Funding: The Open Society Foundations June 15 launched a $10 million Transparency Champions Challenge “to empower reformers around the world to improve government responsiveness and accountability.” The Open Society pledge of new resources to support the efforts of civil society and government transparency champions hinges on other governments, companies, and/or private foundations coming forward with similar commitments, with the goal of raising $50 million by 2014.
United Kingdom: A posting in the FOIMan blog “looks at new guidance issued by the Cabinet Office which appears to directly contradict the Information Commissioner.”

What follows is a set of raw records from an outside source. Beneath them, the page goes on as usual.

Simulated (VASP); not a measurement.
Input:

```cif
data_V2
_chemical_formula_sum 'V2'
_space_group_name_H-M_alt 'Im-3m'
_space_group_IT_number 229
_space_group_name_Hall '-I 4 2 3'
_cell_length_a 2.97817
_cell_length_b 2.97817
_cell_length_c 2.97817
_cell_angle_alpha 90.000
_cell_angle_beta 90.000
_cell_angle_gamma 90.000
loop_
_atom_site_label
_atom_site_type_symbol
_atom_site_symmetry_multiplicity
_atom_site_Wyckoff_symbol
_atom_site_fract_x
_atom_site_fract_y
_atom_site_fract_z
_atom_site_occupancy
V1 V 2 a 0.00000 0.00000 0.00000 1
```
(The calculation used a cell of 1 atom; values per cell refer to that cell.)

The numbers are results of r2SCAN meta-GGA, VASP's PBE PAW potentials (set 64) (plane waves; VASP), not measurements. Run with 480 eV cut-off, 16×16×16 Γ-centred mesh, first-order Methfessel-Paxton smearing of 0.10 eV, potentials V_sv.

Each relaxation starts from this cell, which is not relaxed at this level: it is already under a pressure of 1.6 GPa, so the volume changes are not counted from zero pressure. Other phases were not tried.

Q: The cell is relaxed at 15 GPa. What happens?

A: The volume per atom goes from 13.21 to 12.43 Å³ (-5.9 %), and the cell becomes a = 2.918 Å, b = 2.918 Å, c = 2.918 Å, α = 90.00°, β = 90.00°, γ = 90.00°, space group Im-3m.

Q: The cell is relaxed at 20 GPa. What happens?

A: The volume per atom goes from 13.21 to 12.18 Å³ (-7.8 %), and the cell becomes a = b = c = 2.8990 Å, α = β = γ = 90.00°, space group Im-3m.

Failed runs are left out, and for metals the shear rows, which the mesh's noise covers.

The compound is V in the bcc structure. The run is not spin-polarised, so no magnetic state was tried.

Open Data: An international conference on open data and agriculture is held in Washington, the first-of-its-kind G-8 International Conference on Open Data for Agriculture.
Europe: The LAPSI 2.0 network discusses its goals, saying it is focusing its attention in the first year of activities on the “legal interoperability” of licences. The LAPSI 2.0 network will also be “working hard to embed PSI and open data in the institutional culture of the public sector, and – if this does not work – on the enforcement of the rules on PSI and open data through efficient and effective redress mechanisms. While many public bodies have embraced open data, there are still many more that need to be convinced about the benefits for economic growth, participation and accountability.”
The group also said: Over the next two years, LAPSI 2.0, in cooperation with other projects and initiatives, will organise two conferences and a number of workshops on the legal aspects of PSI and open data. Our first conference is already planned: on October 24th, we hope to see you in Ljubljana for a great day on “The new PSI directive: what’s next?”. We are also planning workshops at the Samos Summit in July and you can find us at all the important open data events, including the OKCon in Geneva.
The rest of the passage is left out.